Chely Wright’s Reading, Writing + Rhythm Hits All the Right Notes
For the past 10 years, Chely Wright has headlined the Chely Wright Reading, Writing and Rhythm concert event to help schools secure musical instruments and to bring awareness to the need for the continued funding of music education in schools. To date, the event has raised more than $1 million toward that goal and has benefited more than 20 states nationwide.
This year's event, held Tuesday night, June 8 at Nashville's Tennessee Performing Arts Center, was punctuated by recent newsworthy events, including the devastating May floods in Nashville and the surrounding area, and Chely's very public coming-out -- situations the singer herself worried could keep fans -- not to mention sponsors or even her fellow artists -- away.

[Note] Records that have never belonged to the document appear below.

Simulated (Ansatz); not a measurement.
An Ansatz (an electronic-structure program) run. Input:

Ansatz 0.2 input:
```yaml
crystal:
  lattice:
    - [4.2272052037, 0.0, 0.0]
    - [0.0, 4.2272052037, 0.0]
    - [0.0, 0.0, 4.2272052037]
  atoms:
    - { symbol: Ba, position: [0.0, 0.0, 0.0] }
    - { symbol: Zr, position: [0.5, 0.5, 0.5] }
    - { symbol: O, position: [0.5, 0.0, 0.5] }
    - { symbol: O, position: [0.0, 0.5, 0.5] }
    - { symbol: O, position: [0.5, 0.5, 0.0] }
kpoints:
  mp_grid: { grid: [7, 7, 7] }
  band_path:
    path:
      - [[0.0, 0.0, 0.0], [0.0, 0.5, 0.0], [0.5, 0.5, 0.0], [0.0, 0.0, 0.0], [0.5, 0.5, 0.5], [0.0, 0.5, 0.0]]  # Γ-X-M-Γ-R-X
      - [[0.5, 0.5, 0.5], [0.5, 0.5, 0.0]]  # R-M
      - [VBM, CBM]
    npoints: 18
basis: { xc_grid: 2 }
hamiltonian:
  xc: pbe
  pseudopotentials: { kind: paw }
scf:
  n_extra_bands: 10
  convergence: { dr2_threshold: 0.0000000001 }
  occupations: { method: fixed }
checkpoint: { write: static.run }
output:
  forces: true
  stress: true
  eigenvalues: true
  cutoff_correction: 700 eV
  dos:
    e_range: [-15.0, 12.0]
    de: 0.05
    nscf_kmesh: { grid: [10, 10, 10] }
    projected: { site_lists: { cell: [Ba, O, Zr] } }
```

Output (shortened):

"I was nervous to come back," Chely tells The Boot. "The fans in country music have been incredible. Country music fans are loving and supportive. They know I love 'em, and as Minnie Pearl said, 'If you love 'em, they'll love you back. And boy, are they!"
With a nearly full house in TPAC's Polk Theater, and a stellar lineup that included Trisha Yearwood, Jamey Johnson, Bucky Covington, Justin Moore, SHeDAISY, Buxton Hughes, Jann Arden and Rodney Crowell, support for the singer and her charity was on the minds of all of those who took time out from one of the most hectic, event-filled weeks of their year to stress the importance of offering children the chance to express themselves through music. Attendees were also asked to bring canned goods to the venue, collected by the Second Harvest Food Bank and designated for flood victims who are still trying to recover. More than one ton of food was reportedly collected throughout the evening.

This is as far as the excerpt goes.